- Lacey (a pseudonym) v Attorney General for New South Wales  NSWCA 27
- Bentley v R; Davies v R; Thomas v R; Tilley v R  NSWCCA 18
Local Court and Children’s Court – power to control proceedings – hearing of matter by magistrate of a particular gender
In this decision, the Court of Appeal has held that the Local Court (and so the Children’s Court) has power to impose a conditional permanent stay of proceedings – potentially including, at least in these circumstances, the power to order that the matter must be stayed unless heard by a female magistrate.
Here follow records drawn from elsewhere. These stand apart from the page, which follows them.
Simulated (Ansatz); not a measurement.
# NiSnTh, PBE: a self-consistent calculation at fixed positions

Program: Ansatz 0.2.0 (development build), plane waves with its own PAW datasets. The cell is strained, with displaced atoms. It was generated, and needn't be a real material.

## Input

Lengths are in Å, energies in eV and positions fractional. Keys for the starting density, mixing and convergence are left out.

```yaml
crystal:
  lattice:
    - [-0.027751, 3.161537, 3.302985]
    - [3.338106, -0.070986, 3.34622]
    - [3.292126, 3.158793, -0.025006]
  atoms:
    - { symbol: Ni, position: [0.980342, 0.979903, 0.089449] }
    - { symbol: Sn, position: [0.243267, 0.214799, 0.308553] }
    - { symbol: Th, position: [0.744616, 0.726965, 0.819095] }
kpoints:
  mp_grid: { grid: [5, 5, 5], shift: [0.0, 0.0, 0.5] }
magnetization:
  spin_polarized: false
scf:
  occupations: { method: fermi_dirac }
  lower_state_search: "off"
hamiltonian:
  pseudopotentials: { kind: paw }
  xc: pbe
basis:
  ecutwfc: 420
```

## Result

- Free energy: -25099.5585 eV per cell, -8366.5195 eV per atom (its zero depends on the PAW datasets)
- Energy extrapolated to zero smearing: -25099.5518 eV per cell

The applicant is a young Aboriginal woman, who was 15 years old when the alleged offences happened. The matter is before the Children’s Court – relevantly, in a rural/regional area, where only one magistrate sits. The prosecution case includes footage of a strip search, said to involve segments where the applicant’s chest and buttocks were exposed. Part of the applicant’s case is that at least some of the video of the strip search needs to be played, and the search was illegal. There was evidence before the Court that in Aboriginal cultures, the showing of a woman’s sensitive parts is considered women’s business; that women’s business must not be observed by males; and that the division of men’s and women’s business has been practiced for thousands of years. The applicant told a Field Officer that if the matter could not be heard by a female magistrate, then she did not want to defend the matter. In the Children’s Court she sought orders preventing men from seeing the footage – including an order that the matter be heard by a female magistrate, that no men be present when the video is played, and that it not be disclosed to men; in the alternative, an order that the matter be moved to the Children’s Court sitting in a different location, where a female magistrate regularly sits; and failing any of those orders, an order that the matter be permanently stayed. Notably, the applicant was in custody at the time the matter was originally heard and proceedings were delayed while this was determined, such was the strength of her principles on this issue (she now appears to be on bail).
The matter was originally heard by a magistrate in the Children’s Court, who declined to make the orders. That was appealed to the Supreme Court in TR v Constable Cox & Ors  NSWSC 389, where Wilson J dismissed the appeal. This is the proceeding appealing against Wilson J’s decision.